There was, back in 2009, good intelligence suggesting that there would be a TMZ Sports. We are free, today, to imagine what that might have looked like -- the loathing-steeped questions (about Kris Jenner or something) yelped at Rob Gronkowski outside a nightclub and the shouted blue puns about Lindsey Vonn's Instagram account -- because the plan was dead by 2011. We should celebrate this every day.
Original flavor TMZ may always be with us, or at least will be with us for as long as there are both aspiring actors and cameramen willing to wait outside Los Angeles comedy clubs to ask David Spade questions about Amanda Bynes and people who want to hear the answer. (David Spade will, of course, obviously always be willing to answer that question.) In its own horrifying way, TMZ is a pretty much perfect delivery vessel for this sort of wheezing, leering celebrity-related non-information. It's both smugly knowing and clangingly idiotic, powered by scoopy gossip and fully innocent of any actual knowledge, and fully about itself while also transparently hating itself.

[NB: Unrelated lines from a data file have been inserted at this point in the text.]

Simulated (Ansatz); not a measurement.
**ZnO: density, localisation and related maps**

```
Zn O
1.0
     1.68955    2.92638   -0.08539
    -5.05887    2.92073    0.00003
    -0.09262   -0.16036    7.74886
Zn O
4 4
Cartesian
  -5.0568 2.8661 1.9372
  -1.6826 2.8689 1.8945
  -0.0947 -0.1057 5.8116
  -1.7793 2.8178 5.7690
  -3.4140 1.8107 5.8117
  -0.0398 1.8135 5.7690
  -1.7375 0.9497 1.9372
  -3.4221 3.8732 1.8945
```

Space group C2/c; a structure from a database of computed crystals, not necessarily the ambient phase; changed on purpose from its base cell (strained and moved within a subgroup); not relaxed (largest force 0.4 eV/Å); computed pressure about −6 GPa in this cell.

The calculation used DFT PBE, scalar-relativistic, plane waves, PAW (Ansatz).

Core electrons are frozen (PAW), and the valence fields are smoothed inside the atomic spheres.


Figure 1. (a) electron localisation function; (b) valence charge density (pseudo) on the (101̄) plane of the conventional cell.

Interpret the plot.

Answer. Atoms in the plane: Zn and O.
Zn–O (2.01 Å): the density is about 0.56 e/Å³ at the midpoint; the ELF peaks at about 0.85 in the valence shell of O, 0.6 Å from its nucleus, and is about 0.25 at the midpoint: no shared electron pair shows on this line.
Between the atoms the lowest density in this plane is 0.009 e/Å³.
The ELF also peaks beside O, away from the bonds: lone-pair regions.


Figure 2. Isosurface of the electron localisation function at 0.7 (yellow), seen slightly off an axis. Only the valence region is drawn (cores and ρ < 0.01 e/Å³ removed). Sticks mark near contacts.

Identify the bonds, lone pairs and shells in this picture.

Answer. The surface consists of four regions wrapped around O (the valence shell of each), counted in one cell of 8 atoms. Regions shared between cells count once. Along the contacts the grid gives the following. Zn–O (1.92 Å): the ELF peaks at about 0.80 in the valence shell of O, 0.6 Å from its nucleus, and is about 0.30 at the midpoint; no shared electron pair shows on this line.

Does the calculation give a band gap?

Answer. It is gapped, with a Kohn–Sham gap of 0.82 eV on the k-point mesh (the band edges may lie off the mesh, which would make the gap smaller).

This is, however depressingly, exactly the right way to engage a tipsy David Spade on the subject of whether a mentally ill former child actress is still hot -- the two speak the same rancid dialect. But it's no way to talk about sports, at least to people who care at all about sports. While a great deal of television's Protracted Fakey-Fake Sport-Bickering programming is grounded in hacky, loveless judgment, the only reason we could conceivably care in the first place is a certain affection for a game, its players, and the experience of watching both.
TMZ, which has a punnily captioned Octomom upskirt photo where its heart should be, is not for fans. It's for the opposite of fans. Which makes it pretty gratifying to watch Kenneth Faried -- after being waylaid by TMZ in the DMZ between a nightclub and a waiting black sport-utility vehicle -- upend the entire TMZ thing just by being Kenneth Faried.
There's just a lot to enjoy, here, with none of it coming from the ostensible entertainment professionals involved.
There is, for starters, the fact that the dude doing the queasy Dave Grohl impersonation transparently has no idea who Faried is when he starts barking inanities at him.
"How long did it take you for your hair to grow that long?" our reporter asks the back of a tipsy tall person getting into a car. Only later does our guy stop to ask who the long-haired tall person is, and gets the helpful answer -- from Faried himself --"I'm black." Then the TMZ dude asks, "is there any food that you like to eat?" and "what's the secret to running fast?"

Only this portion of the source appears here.